Once dielectric heating was known, the next step towards using it to cook food was soon followed. At the 1933 Word’s Fair in Chicago, the Westinghouse company demonstrated cooking steaks and potatoes between two metal plates that were connected to a shortwave transmitter.
In 1937, Bell Labs, which if you remember from a previous episode invented everything, received a patent for dielectric heating.
Beyond novelty uses of cooking a steak between two pieces of metal, not much was done with the concept of dielectric heating until 1945.
That was when the previously mentioned Percy Spencer melted the candy bar in his pocket. While he didn’t discover dielectric heating, he did something that no one else bothered to seriously do before. He wondered if this could be turned into a product.
Spencer was an employee of the Raytheon Corporation and was working on a radar installation and was standing in front of a magnetron. A magnetron is the thing inside every microwave today and is at the heart of a radar system. It converts electricity to electromagnetic radio waves.
He immediately sent an assistant out to get some popcorn, and he tried to make it pop placing it in front of the magnetron….and it worked! Popcorn went flying all over the place.
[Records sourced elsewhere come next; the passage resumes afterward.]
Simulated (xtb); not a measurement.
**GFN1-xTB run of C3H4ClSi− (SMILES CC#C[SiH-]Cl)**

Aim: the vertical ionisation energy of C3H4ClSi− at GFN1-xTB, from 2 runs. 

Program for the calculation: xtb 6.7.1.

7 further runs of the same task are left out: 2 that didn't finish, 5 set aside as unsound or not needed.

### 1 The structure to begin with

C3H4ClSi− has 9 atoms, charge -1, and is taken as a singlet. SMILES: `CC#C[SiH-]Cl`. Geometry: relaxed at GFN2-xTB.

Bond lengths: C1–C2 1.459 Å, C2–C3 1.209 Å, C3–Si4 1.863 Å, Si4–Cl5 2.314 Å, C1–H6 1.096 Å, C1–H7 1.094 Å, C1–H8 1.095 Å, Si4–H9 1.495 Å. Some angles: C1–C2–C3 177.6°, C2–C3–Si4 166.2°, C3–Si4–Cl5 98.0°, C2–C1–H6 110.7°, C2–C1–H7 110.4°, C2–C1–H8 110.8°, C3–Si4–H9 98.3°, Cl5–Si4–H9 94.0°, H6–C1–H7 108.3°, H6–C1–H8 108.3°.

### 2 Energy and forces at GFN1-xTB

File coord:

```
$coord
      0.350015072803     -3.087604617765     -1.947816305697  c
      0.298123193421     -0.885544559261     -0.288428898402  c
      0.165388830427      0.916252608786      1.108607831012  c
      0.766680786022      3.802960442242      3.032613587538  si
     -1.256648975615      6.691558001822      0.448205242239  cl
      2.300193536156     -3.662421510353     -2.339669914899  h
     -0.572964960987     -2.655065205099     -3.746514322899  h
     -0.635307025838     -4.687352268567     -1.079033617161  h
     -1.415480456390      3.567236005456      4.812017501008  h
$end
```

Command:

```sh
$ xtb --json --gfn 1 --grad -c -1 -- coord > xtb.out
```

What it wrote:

Next, he then tried to cook an egg. He put a raw egg in a teapot and placed the magnetron directly overhead. One of his associates looked into the teapot at the exact moment the egg exploded, and he got a face full of egg. The egg exploded because the inside was cooking, and it built up too much pressure.
The next step in his tinkering was to focus the waves coming out of the magnetron into a metal box. The metal box wouldn’t allow any of the electromagnetic waves coming out of the magnetron to escape, greatly increasing the intensity inside the box.
This was the first microwave oven.
..and by the way, for all his efforts for creating one of the most popular cooking appliances in the world, Percy Spencer received a whopping $2 from Raytheon.
It only took two years from Percy Spencer’s cooking popcorn in front of a radar, to the release of the first commercial microwave oven.
In 1947, Raytheon released the “Radarrange”. Compared to modern microwaves, it was huge. It was basically the size of a refrigerator and weighed 750 pounds. It cost $5,000 dollars in 1947, which would be over $58,000 today.
It consumed three kilowatts of electricity, and it had to be water-cooled because it got so hot.
The initial market for these huge microwave devices was restaurants and, believe it or not, airplanes. The idea behind using it on an airplane is that it eliminated the heating unit which a regular oven would have been a safety concern, and it could quickly reheat meals for passengers. However, the huge size and weight of the device probably overwhelmed any benefits.
One of the earliest surviving commercial microwaves sits on the NS Savannah, which was the world’s first nuclear-powered merchant ship. Today it is a museum ship in Baltimore harbor, but you can still see the original Raytheon Radarrange in the galley.
As with most technology, microwaves got smaller and cheaper. In 1955, Raytheon licensed its technology to the Tappan Corporation which made kitchen appliances. It introduced the Tappan RL-1 which was the size of a regular oven, and it cost $1,295, or about $11,000 today.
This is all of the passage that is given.